A prominent member of the Department of Government Efficiency was beaten in an attempted carjacking in Washington this week, prompting President Trump to renew his threat of a federal takeover of the city.
The victim was Edward Coristine, a 19-year-old software engineer known by his online sobriquet, Big Balls, according to the police, who said he was surrounded and attacked by 10 young assailants outside his car.
In a social media post on Tuesday afternoon, Mr. Trump shared a photograph that appeared to show Mr. Coristine lying in the street bleeding, battered and shirtless, writing that crime in the nation’s capital was “totally out of control,” though the city’s crime rates have been falling.
“If D.C. doesn’t get its act together, and quickly, we will have no choice but to take Federal control of the City,” he said.

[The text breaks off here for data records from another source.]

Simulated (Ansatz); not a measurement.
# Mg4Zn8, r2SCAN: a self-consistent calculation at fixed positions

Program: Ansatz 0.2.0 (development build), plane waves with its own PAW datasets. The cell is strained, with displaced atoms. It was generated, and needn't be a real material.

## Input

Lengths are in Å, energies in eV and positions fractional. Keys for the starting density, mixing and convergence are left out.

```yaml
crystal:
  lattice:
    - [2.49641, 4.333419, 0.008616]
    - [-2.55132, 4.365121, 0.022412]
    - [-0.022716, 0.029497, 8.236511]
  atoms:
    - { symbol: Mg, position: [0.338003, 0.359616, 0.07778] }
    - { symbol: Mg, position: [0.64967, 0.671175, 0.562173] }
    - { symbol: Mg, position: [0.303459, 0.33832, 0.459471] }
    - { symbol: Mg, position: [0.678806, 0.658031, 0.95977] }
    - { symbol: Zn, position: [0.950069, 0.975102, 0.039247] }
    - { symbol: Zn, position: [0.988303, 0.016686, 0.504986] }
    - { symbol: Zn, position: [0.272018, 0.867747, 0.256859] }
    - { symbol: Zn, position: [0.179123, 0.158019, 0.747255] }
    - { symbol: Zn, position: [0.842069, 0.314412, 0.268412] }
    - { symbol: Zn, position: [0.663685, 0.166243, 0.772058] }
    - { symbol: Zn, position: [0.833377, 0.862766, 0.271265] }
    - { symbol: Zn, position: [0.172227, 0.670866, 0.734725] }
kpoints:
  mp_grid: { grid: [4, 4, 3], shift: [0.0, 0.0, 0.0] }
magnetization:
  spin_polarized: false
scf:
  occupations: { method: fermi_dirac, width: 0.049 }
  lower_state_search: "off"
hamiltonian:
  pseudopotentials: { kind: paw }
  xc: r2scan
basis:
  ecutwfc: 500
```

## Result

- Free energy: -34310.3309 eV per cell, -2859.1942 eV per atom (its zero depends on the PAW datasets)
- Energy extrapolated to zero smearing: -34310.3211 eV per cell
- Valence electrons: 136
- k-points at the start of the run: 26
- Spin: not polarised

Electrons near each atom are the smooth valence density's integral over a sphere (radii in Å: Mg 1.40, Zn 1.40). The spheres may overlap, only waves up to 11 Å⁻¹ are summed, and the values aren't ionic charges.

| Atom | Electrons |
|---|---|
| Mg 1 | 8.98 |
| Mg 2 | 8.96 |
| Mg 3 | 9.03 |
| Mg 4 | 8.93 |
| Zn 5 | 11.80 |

The president argued that young people in the city do not fear consequences if they commit crimes, tapping into a thorny local issue. Youth crime remains a trouble spot for D.C., with young people making up a majority of the arrests for robbery and carjacking. In April, Mayor Muriel E. Bowser announced the creation of a special police unit specifically dedicated to preventing and responding to juvenile crime.
“The Law in D.C. must be changed to prosecute these ‘minors’ as adults, and lock them up for a long time, starting at age 14,” Mr. Trump said in his social media post on Tuesday.